In the path you took to become a fiber artist, was there an event, a project or a person fundamental to your professional growth?

I do feel like I have a lot of people to thank for my path to fiber arts. Growing up in Sweden I watched my mother and grandmother weaving while surrounded by Josef Frank fabrics and this certainly started my love of fiber. As I got older I noticed that my favorite artists, including Magdalena Abakanovicz, used fibers in their work and this started to intrigue me more as I grew as an artist. Throughout my education as an artist, I have been so lucky to have amazing teachers and mentors like Charlie Swanson, Gail Fredell, and Jack Massey who have inspired me. In terms of a person who has truly guided me in this endeavour, it has been Charlotte Hamlin: my professor, my sometime colleague, my friend, my advisor, and just a super person. Without her guidance, support, and intelligence I would not be where I am today.

“Depletion” is a wall sculpture consisting of felted and indigo dyed hollow forms, copyright Anna Kristina Goransson

“Depletion – detail” is a wall sculpture consisting of felted and indigo dyed hollow forms, copyright Anna Kristina Goransson

What are your sources of inspiration? How do you choose the subjects of your work? Are there artists or artistic currents that inspire you?

Most of my work is a combination of looking at nature’s wonder, drawing in my sketchbook, and finding ways to combine an emotional topic with the patterns and forms of nature.  While I am making a piece I have a lot of hours to think and things tend to evolve in my mind and I start working between my sketchbook and day-dreaming (for lack of a better term). I do love looking at art but it doesn’t really inspire my creative process. A walk in the woods or looking at trees informs my art making much more.

“Defenses”, copyright Anna Kristina Goransson

“Defenses – detail”, copyright Anna Kristina Goransson

Can you tell us about your sculpture A Well Balanced Life?

This piece came out of feeling overwhelmed by many things in life. Being a mother, a wife, an artist, a daughter…it all can seem to be too much sometimes. I was thinking how people always say to me, “How do you do it all?” and in my mind I think, “Well, I don’t do it all and what I do is all half-assed and I usually feel in a delicate balance between sanity and just crumbling, like a pile of rocks about to fall”. Hence, I made the piece “A Well Balanced Life?”. It is also questioning the ever present pressure of having a well balanced life which seems, in fact, impossible.
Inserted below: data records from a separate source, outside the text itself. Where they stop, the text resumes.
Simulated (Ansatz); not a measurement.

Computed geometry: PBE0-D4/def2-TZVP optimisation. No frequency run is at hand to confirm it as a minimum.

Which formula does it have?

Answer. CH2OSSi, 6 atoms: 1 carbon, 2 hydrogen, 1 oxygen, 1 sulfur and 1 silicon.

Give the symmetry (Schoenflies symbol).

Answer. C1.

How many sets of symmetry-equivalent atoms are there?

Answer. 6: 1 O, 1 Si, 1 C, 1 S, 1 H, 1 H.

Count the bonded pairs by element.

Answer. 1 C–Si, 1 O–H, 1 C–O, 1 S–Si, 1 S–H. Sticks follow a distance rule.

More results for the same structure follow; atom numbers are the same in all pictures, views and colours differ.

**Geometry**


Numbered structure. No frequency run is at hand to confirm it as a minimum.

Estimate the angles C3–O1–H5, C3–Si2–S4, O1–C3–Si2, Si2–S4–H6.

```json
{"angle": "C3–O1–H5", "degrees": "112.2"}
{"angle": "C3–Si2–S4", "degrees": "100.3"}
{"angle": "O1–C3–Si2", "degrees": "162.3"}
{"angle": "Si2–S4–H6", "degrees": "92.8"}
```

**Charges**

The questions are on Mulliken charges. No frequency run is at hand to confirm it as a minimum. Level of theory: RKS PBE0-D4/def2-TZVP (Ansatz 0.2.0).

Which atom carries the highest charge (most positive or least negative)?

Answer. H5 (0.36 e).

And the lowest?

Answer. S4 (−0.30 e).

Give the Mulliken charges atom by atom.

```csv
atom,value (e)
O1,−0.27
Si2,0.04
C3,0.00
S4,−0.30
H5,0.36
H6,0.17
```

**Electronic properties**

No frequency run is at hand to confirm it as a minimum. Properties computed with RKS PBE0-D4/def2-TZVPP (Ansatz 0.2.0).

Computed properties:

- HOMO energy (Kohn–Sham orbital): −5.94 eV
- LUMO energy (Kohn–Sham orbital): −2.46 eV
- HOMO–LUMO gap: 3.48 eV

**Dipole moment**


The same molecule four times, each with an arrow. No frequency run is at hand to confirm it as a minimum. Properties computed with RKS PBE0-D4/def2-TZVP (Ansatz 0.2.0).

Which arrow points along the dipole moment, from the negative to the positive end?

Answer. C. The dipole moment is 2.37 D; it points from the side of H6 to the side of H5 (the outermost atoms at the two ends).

“A Well Balanced Life?detail, is an installation of felted and dyed hollow “rocks” that seemingly balance in a tall, precarious stack. Copyright Anna Kristina Goransson

“A Well Balanced Life?detail, is an installation of felted and dyed hollow “rocks” that seemingly balance in a tall, precarious stack. Copyright Anna Kristina Goransson

 

What is, in your opinion, the relationship between art and craftsmanship? How important are they for you and what role do craft techniques play in the creation of your felt works?

I don’t believe there is a certain type of craftsmanship, I think any artist has craftsmanship and skill in whatever they are creating, whether they are creating art out of chewing gum or weaving geometric patterns out of fine silk. If you are making art, you are taking craftsmanship into consideration and making it your type of craftsmanship. I have come to feel that craftsmanship is subjective and I can appreciate most artists’ take on it. I do like to have my work get to a certain level of finish and yet, I’m never quite happy with it, and feel it could be even better crafted.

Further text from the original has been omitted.